A Sensibility Tuned to the Wonders of the World: Jean Kent launches ‘Scavenger’s Season’ by Kit Kelen

Scavenger’s Season by Kit Kelen, published by Puncher & Wattmann, was launched by Jean Kent at The Press Book Club, Newcastle on 18th December 2014.

scavengers_season_310_459_sIt is a very special pleasure tonight to introduce you to Kit Kelen’s new collection of poems, Scavenger’s Season, published by Puncher & Wattmann.

Over the last year, one of Kit’s projects was the production of an anthology of poetry from Newcastle and the Hunter region, which he invited me to co-edit.

The book we assembled, A Slow Combusting Hymn, is an abundant celebration of both the best current poetry in this region and the region itself.  It is, as Kit describes it in the cover flap, a ‘book of words for and from a place’.  It is a book of ‘experience of somewhere’ – and that somewhere is the place  ‘most of the poets in its pages call home’.

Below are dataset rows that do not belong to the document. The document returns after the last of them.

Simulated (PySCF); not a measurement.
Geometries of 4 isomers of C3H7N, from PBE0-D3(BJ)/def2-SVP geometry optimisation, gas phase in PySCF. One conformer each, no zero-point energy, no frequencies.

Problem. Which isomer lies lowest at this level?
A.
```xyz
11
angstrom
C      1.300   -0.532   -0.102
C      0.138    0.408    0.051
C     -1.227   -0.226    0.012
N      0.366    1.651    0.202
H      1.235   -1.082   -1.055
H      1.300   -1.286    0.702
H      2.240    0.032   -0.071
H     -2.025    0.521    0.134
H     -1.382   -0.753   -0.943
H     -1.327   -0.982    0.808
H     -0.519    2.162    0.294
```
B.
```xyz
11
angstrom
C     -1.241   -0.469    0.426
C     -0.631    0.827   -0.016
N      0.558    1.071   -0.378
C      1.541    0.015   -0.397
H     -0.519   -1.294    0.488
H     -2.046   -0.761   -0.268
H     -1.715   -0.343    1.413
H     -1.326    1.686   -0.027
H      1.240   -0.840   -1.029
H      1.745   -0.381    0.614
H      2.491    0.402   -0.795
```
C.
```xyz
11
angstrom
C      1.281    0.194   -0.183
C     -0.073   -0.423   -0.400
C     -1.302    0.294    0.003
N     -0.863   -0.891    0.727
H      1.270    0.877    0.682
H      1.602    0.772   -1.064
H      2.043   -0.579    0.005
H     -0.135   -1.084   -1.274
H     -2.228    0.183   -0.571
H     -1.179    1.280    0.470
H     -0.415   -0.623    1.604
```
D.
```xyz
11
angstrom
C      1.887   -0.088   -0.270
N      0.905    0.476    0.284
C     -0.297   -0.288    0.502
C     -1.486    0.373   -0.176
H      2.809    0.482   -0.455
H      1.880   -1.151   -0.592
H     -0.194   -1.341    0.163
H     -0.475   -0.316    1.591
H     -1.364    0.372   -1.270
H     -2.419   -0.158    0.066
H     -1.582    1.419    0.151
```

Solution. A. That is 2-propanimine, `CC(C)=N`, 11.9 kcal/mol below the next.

The idea for A Slow Combusting Hymn began at Kit’s home, a small paradise in the bush at Markwell, near Bulahdelah. We saw a glimpse of his place in his poems in the anthology, in descriptions like this from ‘Time with the Sky’

of stray clouds
and of skies untethered
all gone floating

It is a place where there is

no blue like the blue after rain
then everything has its true smell
like childhood returned
then the sun learns its yellow
and thick socks keep you

the house sinks in its sandstone roots
a year deeper fenceposts …

Now, in Scavenger’s Season, we have another celebration: an abundant twenty-five years worth of poems, and at the heart of all this writing, Kit’s love of the place he calls home.

In Kit’s poems, we are treated to a sensibility tuned to the wonders of the world.  He celebrates so many ‘small things’ in the landscape – wings and grasses, fences and creeks – and even the way a human might need to ‘puzzle a way in my limbs / as roos do’ in order to follow, or pause, on a track … There is a sense of not only the words but the whole human being behind the words being immersed within beautifully lived-in moments.

The world in this book is full of potential and good things. Some of them are very simple, and sensual. In ‘mulberry hill of plantings’, I love the utter charm of his description as a stick is planted and thoughts seep through the poem of purple fruit for tarts and birds drunk on the fermenting fruit.  So few words are used, but all the stained mulberry fingers and lips of childhood seem to be there, along with the adult uncertainty of what will come from these cuttings.

The poem ‘fantasy here at home’ refers to “a tiny stone cottage / where the bush cosies up”, and suggests that this might be

big enough for a virtual age
where all there’s to know
crowds the head of a pin
so a pinhead like me
may still hear the birds …

 We, too, can hear the birds in these poems – kookaburras, a frog mouth, white cockatoos, black cockies … even the voices of flies and ants and the speech of “hoof and snout and paw”.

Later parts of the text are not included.